By Peter Nurse
Investing.com - The U.S. dollar edged lower in early European trade Wednesday, but remained near a 20-year high as traders sought out this safe haven in the face of renewed recession fears, soaring gas prices, and political uncertainty in the U.K.
At 2:55 AM ET (0655 GMT), the Dollar Index, which tracks the greenback against a basket of six other currencies, traded 0.1% lower to 106.285, just off its overnight 20-year peak at 106.57.
EUR/USD fell 0.1% to 1.0260, marginally above its overnight low of 1.0236, its weakest since late 2002, following the publication of S&P GIobal's composite purchasing managers index for the single currency bloc, which registered its lowest reading in 16 months and pointed to an oncoming recession.
Adding to the negative sentiment are fears of gas rationing in Europe as Russia threatens to cut supplies further. German and French year-ahead power prices are around record highs as regulators try to ensure enough gas is bought for storage as the winter approaches.
German factory orders provided a rare piece of good news, rising by 0.1% in May from April, climbing for the first time in four months in May. Attention now turns to the release of Eurozone retail sales figures later in the session, with the key release expected to post a 0.4% monthly rise in May.
GBP/USD fell 0.3% to 1.1923, near to a two-year low with Prime Minister Boris Johnson under severe pressure after Tuesday’s resignation of two top government ministers, both saying he was not fit to govern.
USD/JPY fell 0.6% to 135.04, with the Japanese yen, another safe haven, in demand, while the risk-sensitive AUD/USD down 0.3% to 0.6780, under pressure on worries over the global economy.
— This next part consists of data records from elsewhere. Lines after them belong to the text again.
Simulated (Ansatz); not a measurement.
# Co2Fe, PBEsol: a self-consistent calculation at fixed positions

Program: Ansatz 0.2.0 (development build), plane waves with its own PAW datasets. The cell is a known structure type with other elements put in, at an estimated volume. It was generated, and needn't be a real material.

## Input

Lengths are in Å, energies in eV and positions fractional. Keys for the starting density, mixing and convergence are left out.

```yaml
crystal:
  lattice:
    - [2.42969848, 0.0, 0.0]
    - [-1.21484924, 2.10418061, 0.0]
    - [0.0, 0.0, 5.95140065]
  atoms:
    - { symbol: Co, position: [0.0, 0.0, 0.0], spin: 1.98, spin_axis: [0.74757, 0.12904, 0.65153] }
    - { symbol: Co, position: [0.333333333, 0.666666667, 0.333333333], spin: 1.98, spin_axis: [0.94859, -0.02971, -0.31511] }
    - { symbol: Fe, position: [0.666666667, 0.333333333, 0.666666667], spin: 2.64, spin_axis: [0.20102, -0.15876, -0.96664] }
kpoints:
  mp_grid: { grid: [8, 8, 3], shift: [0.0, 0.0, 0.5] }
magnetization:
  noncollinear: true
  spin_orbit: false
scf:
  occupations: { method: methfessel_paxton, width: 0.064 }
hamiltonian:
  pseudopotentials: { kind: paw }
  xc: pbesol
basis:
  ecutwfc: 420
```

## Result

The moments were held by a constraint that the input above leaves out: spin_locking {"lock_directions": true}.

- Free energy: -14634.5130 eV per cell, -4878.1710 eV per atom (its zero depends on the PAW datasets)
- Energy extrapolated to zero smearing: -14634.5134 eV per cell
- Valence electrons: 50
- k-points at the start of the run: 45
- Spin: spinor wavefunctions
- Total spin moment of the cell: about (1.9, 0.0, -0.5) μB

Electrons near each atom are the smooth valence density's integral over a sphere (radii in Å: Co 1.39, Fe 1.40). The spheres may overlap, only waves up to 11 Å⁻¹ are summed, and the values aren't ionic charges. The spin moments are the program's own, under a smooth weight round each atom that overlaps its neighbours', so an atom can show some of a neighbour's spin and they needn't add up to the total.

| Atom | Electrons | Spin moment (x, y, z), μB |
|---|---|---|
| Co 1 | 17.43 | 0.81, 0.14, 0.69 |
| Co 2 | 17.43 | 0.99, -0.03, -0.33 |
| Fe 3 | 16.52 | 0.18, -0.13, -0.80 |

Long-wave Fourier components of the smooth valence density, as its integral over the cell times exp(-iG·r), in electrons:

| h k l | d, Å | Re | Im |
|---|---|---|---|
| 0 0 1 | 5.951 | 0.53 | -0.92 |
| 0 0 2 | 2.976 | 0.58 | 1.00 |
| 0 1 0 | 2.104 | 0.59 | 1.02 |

The release of the minutes from the last Federal Reserve meeting will be of particular interest later in the session, with this get-together resulting in the U.S. central bank raising interest rates by 75 basis points, its largest hike since 1994.
Traders are bracing for another 75-basis-point rate hike at the end of the month, with inflation remaining at highly elevated levels, and this has resulted in the yield of the 2-year Treasury climbing above that of the benchmark 10-year Treasury. This is usually taken as a sign of an upcoming recession.